The first set of experiments are intended to evaluate the quality of the maps produced by our proposed system. To this end, we used a self-built robot (Fig. 2a) based on the open source and open hardware robotic platform MARRtino RobotFootnote 4, and equipped it with a Microsoft Kinect for Windows V2 RGB-D sensor and an Hokuyo UTM-30LX laser range finder. The difference in hardware specifications between both sensors is highlighted in Table 1. We implemented the components of our system in C++ as ROS nodes, publicly available as open sourceFootnote 5\({^{, }}\)Footnote 6.

Table 1. Comparison of the technical specification of the two sensors.

As a prior step before performing the experiments, we calibrated the robot to obtain the extrinsic sensor parameters \(\mathbf {T}_{c}^{r}\) and \(\mathbf {T}_{l}^{r}\) using the unsupervised calibration procedure explained in [4].

We tested our approach in two different indoor environments: a domestic environment of \(60 m^2\) and a corridor of our department at the Sapienza University of Rome, hereinafter denoted as \(\mathcal {M}_{home}\) and \(\mathcal {M}_{uni}\) respectively. The experimentation and validation is performed in two steps. First, we record a dataset containing the laser scans and the RGB-D data gathered by both on-board sensors together with the odometry provided by the platform while manually driving the robot around the test environments. This dataset is used to produce a map of the environment using our system. Then, once each map is constructed, we record a second dataset where the robot follows a different trajectory than the one used for mapping. We use this second dataset to validate localization with respect to the previously created maps using both sensors.

In order to validate our approach, we compare the map \(\mathcal {M}_{our}\), built with virtual scans \(\{\mathbf {s}_{v_{1:t}}\}\), with respect to the map \(\mathcal {M}_{ref}\), built with the real scans, denoted as \(\{\mathbf {s}_{r_{1:t}}\}\) and collected from the Hokuyo laser. Results are shown in Fig. 3. We also show that using available ROS tools, i.e. depthimage_to_laserscan + gmapping, in these scenarios does not provide a robust solution, since the output maps cannot be used for navigation tasks.

To obtain a quantitative comparison, we compute the percentage difference between the two corresponding images with the following formula:

$$\begin{aligned} \varDelta= & {} 100 \sum _{k=1}^{K} | \frac{u_{our_k}-u_{ref_k}}{K} | \end{aligned}$$
(5)

where \(u_{ref_k}\) and \(u_{our_k}\) are the \(k^{th}\) pixel values of \(\mathcal {M}_{ref}\) and \(\mathcal {M}_{our}\) respectively. From the experiments we obtain that the difference of \(\mathcal {M}_{ref}\) is \(1.86\%\) with \(\mathcal {M}_{home}\) and \(1.27\%\) with \(\mathcal {M}_{uni}\). This shows that if the system is properly calibrated then the RGB-D sensor can return a map that is almost undistinguishable from the one provided by the laser. The main difference between these sensors is in the angular extension of the measurement since the depth camera has a field of view that is less than one third of the laser scanner one. As a direct consequence, the map generated by the laser has some details that could not be detected by the Kinect due to its restricted angle of view, as shown in detail in Fig. 4.

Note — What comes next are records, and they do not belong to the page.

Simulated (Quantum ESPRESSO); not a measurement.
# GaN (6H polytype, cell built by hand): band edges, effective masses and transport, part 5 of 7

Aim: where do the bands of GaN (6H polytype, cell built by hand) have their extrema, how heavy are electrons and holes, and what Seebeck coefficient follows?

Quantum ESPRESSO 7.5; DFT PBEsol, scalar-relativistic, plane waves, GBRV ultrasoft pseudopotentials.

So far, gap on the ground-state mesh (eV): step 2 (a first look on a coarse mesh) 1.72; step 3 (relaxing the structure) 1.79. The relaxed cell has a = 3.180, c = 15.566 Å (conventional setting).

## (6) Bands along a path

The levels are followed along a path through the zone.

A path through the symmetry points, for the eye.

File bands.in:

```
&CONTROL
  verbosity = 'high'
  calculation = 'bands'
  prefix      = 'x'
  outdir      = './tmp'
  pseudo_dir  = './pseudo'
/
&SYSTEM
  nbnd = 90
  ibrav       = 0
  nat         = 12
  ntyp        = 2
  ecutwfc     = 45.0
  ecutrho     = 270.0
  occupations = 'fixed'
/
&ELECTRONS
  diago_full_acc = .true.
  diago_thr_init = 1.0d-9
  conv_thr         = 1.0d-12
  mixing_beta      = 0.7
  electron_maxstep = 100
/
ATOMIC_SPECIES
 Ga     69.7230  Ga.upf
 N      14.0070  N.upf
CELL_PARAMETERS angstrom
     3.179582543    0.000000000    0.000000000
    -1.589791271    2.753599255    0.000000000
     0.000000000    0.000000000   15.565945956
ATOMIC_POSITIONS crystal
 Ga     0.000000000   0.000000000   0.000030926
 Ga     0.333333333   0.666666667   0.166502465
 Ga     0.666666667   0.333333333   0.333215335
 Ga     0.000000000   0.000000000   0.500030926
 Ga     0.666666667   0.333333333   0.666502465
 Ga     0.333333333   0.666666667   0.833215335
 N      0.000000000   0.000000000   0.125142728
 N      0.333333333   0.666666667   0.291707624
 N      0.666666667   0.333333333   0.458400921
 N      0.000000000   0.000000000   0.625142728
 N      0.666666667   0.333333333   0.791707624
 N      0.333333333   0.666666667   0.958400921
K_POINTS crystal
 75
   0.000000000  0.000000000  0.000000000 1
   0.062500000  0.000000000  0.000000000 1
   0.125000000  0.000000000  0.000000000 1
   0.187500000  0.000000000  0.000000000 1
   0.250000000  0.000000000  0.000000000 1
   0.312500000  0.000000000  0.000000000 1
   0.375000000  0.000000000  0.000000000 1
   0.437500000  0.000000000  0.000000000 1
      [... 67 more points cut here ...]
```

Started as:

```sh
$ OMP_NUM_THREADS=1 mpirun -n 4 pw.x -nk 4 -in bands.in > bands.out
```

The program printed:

Table 2. Translational and rotational localization errors with respect to the robot positions given by a localization system using the Hokuyo data (\(\mathbf {s}_{real} + \mathcal {M}_{ref}\))
Fig. 3.
figure 3

Results of the first set of experiments. First row: maps built using available ROS tools. Second row: maps generated with RGB-D scans. Third row: maps generated with laser scans. Last row: superposition of \(\mathcal {M}_{ref}\) on \(\mathcal {M}_{our}\), for a qualitative comparison we show in green the reference map on the map generated with our approach. (Color figure online)

Fig. 4.
figure 4

(a) Corridor map. (b) Detail. The figure shows the \(\mathcal {M}_{ref}\) (in green) superimposed to \(\mathcal {M}_{our}\). (Color figure online)

Fig. 5.
figure 5

Trajectories estimated by the localizer. Left column: \(\mathbf {s}_{virtual} + \mathcal {M}_{our}\). Center column: \(\mathbf {s}_{real} + \mathcal {M}_{ref}\). Right column: superposition of both trajectories.

Fig. 6.
figure 6

(a - b) Estimated trajectories and zoomed area for the corridor map. (c) Trajectory followed by the Pepper robot during a navigation task at University in map \(\mathcal {M}_{our}\).

The second set of experiments aim at evaluating the usability of the maps generated from the previous experiments for navigation tasks by robots with different features (Fig. 2). Thus, we choose to test the particle filter based localization system in [10] to estimate the robot motion in different scenarios. To support our claim, we try to localize the MARRtino robot on \(\mathcal {M}_{our}\) by using the scans generated from the RGB-D sensor and we compare the resulting trajectories with the ones estimated by the localizer on \(\mathcal {M}_{ref}\) using the laser scans, Fig. 5. That is, we measure the translational and rotational error for each robot pose between the reference trajectory and the one obtained with the RGB-D scans. As it is shown in Fig. 6, in some points of the trajectory the localization with the depth camera is less precise than the reference one. To reduce this difference we have accurately calibrated the odometry parameters of the mobile platform, as explained in [4], in order to have a better initial guess of the robot motion. Results are reported in Table 2, showing overall localization errors of \(\sim \)5 cm (translational) and \(\sim \)0.02 rad (rotational).

Furthermore, we test University \(\mathcal {M}_{our}\) map during a navigation task with the Pepper robot. Pepper’s original laser consists of 45 points with a usable range of \(\sim \)3 m. As it’s shown in Fig. 6c, the trajectory reported by the localization system is comparable with the ones executed by robots with more accurate sensors.

5 Conclusions

In this paper, we presented a novel approach to generate accurate 2D maps by using RGB-D cameras. We implemented and evaluated our approach on different datasets acquired in different application scenarios where the use of available packages would not give the same quality of the results. Quantitative experimental results show the effectiveness of the proposed approach, that is able to generate maps whose quality is comparable with the ones generated by laser sensors.

More specifically, we showed that self-localization performance of a robot in different environments are substantially the same when using an RGB-D camera or a laser range-finder. Therefore, this method enables the replacement of laser-based navigation with RGB-D navigation in many applications, yielding a lower cost and improved 3D information for obstacle avoidance.

Despite the results show high effectiveness of the proposed method in the considered situations, we would like to investigate other interesting situations of mapping and navigation for robots equipped with low-cost sensors. Moreover, we want to carry out additional experiments to evaluate in a quantitative way if the performance of depth sensors on typical navigation tasks (e.g., entering a small passages, navigation speed, etc.) are comparable with those of laser-based solutions.